Don’t you know me, Philip, even after I have been among you such a long time?
Separating this from any religious interpretation, consider it as a very human reaction. It is a feeling we have all experienced. Deep inside, we all want to be understood. We want those we love to know who we really are. In our actions, our words, our moments of self-revelation we offer our trust that we will be understood and accepted. Then in an encounter or a question our expectations crumble. Inside there is the painful echo:” I have been with you such a long time and you still don’t know me.” We often forget that Jesus was human like us. He had feelings and he had many occasions to be hurt and disappointed. The thing that is helpful to us is to reflect on how he handled it.
“Lord, I believe; help my unbelief!”
Have you had this experience? Separate what is significant from what is human weakness or lack of perception.

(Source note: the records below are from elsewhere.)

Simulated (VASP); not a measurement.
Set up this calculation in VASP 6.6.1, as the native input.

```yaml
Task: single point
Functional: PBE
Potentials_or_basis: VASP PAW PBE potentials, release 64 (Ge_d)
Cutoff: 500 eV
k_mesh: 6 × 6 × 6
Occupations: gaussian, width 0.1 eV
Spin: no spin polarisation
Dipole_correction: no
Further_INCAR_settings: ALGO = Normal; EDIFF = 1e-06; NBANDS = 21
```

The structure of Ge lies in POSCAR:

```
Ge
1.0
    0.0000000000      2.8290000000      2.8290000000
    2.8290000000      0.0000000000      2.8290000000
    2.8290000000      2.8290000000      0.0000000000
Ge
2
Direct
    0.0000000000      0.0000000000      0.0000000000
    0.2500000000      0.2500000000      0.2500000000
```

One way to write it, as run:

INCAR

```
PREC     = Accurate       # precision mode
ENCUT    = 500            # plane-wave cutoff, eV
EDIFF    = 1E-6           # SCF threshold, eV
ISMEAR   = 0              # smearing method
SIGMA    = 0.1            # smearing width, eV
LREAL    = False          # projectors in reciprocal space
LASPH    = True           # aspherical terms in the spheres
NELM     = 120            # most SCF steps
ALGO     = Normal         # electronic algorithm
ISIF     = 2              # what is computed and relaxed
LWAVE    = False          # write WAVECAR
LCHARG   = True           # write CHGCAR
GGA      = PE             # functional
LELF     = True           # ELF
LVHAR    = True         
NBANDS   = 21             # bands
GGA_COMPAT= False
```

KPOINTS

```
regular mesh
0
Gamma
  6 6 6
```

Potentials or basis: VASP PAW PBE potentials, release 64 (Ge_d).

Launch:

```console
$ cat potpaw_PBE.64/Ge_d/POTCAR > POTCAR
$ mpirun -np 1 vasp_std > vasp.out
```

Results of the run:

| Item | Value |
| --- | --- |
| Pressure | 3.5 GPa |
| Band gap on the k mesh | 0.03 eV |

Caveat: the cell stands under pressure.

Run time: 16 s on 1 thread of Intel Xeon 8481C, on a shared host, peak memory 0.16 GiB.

Jesus said to him, “Have I been with you for so long a time
and you still do not know me, Philip?
Whoever has seen me has seen the Father.
How can you say, ‘Show us the Father’?
Do you not believe that I am in the Father and the Father is in me?
The words that I speak to you I do not speak on my own.
John 14: 1-12
One of the most beautiful qualities of true friendship is to understand and to be understood.
Lucius Annaeus Seneca
In human intercourse the tragedy begins, not when there is misunderstanding about words, but when silence is not understood.
Henry David Thoreau
Everyone at some point in their lives feels excluded and misunderstood.
People understand me so poorly that they don’t even understand my complaint about them not understanding me.
Any fool can know. The point is to understand.
Everything that irritates us about others can lead us to an understanding of ourselves.